Sectors Most Positively Exposed to USD FX

The list of sectors with the highest positive correlation to USD FX is less intuitive:

Chart of the correlation between USD FX returns and the returns of pure sectors factors most positively correlated with it

Pure Sector Factors Most Positively Correlated with USD FX

Sector USD FX Correlation USD FX Correlation
p-value
USD FX Beta USD FX Beta
p-value
Real Estate Investment Trusts 0.29 0.0121 0.39 0.0101
Pulp and Paper 0.30 0.0102 0.52 0.0123
Aerospace and Defense 0.31 0.0084 0.32 0.0206
Beverages Alcoholic 0.33 0.0049 0.43 0.0025
Catalog Specialty Distribution 0.33 0.0045 0.41 0.0349
Department Stores 0.37 0.0020 0.70 0.0085

The list is dominated by import-sensitive sectors that benefit from a boost in U.S. consumer purchasing power from an appreciating USD.  Also, when the USD appreciates, the associated drop in import prices boosts aerospace and defense companies, likely due to depreciating foreign inputs.

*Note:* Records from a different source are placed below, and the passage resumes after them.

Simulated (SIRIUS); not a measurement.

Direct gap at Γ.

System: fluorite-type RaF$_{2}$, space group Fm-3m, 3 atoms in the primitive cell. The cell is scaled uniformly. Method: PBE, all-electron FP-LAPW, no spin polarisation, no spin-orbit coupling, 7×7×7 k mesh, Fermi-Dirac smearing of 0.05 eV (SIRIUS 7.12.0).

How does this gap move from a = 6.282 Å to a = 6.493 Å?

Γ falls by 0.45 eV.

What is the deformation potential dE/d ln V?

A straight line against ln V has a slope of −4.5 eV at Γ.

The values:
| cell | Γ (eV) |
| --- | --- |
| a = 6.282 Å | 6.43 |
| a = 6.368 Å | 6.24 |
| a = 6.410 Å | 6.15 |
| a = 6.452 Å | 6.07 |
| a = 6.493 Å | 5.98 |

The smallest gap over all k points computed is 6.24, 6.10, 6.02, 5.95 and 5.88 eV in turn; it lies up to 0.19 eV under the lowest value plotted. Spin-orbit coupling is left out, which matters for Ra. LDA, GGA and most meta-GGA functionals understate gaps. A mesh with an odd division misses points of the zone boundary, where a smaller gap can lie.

The presence of REITs on the list appears unexpected. Yet, it is due to the same shared variables as the negative correlation between REITs and oil prices: inflation, growth rates, and macroeconomic uncertainty.

Conclusion

  • Industry-specific performance is clouded by market noise.
  • By stripping away the effects of market and macroeconomic variables, we reveal the performance of Pure Sector Factors and their relationships with USD FX.
  • Commodity producers and information technology exporters most consistently suffer from appreciating USD.
  • Importers and retailers most consistently benefit from appreciating USD.
The information herein is not represented or warranted to be accurate, correct, complete or timely.
Past performance is no guarantee of future results.
Copyright © 2012-2015, 
AlphaBetaWorks, a division of Alpha Beta Analytics, LLC. All rights reserved.
Content may not be republished without express written consent.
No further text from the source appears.